"you never noticed"
This record is great for Rock and pop Songwriting, and for cool weird empty spaces musically.
The first track "Concrete Angel" is pretty much vocals and a creepy minor guitar riff with some kind of cool stereo delay. The vocals are like a reflective storytelling thing, like a long poem, and the hook sounds like its a four part multi-track vocal.
So the second song, "Easy Tears" is a big deviation after the first being a lot of light guitar. It opens with piano in a really deep register, which sounds especially deep after the first song. Also as the song goes on we get some envelope filter arpeggiator stuff happening which is pretty awesome, and gradually there is more drum machine happening.
The Guitar comes back with a more analog sounding delay in the third song "Wash your Mouth" This song has a great, open Hook, But feels a little bit constrained. The lyrics also feel a lot more second person and direct here.
The title track "You Never Noticed" Continues a lot of the sounds from the second song, as far as synths and drums go, with the exception that it uses guitar again. This song sounds both very 90's and very 70's at the same time. The the Guitar part sounds like something Blur would do. The direct second person stuff of the lyrics and the the floor toms are in the drums sound like a lot of early 90's MTV type of rock. The synth parts here remind me of the "Future Legend" by Bowie which I think was an intro to "Diamond Dogs"
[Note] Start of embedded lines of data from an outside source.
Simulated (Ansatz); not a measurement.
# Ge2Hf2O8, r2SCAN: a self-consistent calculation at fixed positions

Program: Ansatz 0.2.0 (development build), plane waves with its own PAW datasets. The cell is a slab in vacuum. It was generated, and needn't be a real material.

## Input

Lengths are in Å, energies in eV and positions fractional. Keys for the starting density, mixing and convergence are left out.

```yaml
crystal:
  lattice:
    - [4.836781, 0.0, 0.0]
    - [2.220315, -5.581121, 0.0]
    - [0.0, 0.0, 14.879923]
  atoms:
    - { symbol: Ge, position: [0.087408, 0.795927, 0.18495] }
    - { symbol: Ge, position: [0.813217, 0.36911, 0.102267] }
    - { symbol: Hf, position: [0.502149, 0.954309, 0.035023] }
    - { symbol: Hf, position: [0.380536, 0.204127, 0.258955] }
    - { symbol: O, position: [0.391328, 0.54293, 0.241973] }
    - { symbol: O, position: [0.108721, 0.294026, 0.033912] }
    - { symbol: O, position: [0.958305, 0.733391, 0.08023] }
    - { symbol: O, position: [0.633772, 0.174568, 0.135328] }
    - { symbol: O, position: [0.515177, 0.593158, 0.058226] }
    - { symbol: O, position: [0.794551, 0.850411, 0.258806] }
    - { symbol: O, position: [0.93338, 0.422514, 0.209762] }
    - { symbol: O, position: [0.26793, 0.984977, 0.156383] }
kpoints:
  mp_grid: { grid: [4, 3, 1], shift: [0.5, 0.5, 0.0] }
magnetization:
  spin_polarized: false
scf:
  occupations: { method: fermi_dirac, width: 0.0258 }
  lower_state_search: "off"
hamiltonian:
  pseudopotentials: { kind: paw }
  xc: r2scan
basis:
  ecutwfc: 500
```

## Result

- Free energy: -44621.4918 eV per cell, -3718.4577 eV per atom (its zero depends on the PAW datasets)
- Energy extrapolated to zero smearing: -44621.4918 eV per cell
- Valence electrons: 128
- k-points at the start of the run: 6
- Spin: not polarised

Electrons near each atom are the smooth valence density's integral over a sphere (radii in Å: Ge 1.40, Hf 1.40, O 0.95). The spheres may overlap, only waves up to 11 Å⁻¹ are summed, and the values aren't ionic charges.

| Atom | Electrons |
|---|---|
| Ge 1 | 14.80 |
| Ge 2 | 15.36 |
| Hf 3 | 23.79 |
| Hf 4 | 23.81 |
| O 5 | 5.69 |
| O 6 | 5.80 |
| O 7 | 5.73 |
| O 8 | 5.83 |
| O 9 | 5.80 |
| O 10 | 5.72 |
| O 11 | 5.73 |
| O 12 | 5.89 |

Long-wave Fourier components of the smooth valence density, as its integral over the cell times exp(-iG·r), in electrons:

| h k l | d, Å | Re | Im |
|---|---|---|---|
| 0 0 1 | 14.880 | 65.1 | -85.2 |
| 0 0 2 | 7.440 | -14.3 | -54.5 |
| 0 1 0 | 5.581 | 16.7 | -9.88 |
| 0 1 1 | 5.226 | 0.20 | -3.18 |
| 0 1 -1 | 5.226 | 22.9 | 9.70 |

"Alsup Prayer" isn't a song in the conventional sense, but its one of the highlights of the record. The musical parts of it are an arpeggiator/ arpeggio part with some kind of ominous Cello sounding synth in the background. The Vocals are the really interesting stuff here. They're kind of just a melodic monolouge, but with harmony vocals repeating every phrase. Not totally sure if the vocals are performed with multi tracking or with a delay effect, but they sound really awesome. The song ends kind of abruptly though; I kind of expected it to run into the next song, and function as an intro.
The Last song "Diving Cruelty" Sounds like a 90's end credits of a movie song. The lyrics have some cool clever word play, and the arrangement is a cool mix of a repeating piano riff and strings mostly playing bass and drone notes, and with drums added at dramatic parts, which works well for emphasis. There are a few small Trouble spots I noticed with the vocals on this track. Basically you can hear wind on the mic at one point, and a few harmonies sound a little off. Theese really aren't that distracting though. No big deal.
Overall: I like this album. The lyrics and music are both well written and kept me engaged listening. The sounds of the songs change but also repeat every couple songs, which keeps things moving well without making all the changes strange and unexpected. The Production is good but could be better. Its currently priced at only 3.00 on bandcamp which makes it a no brainer to buy.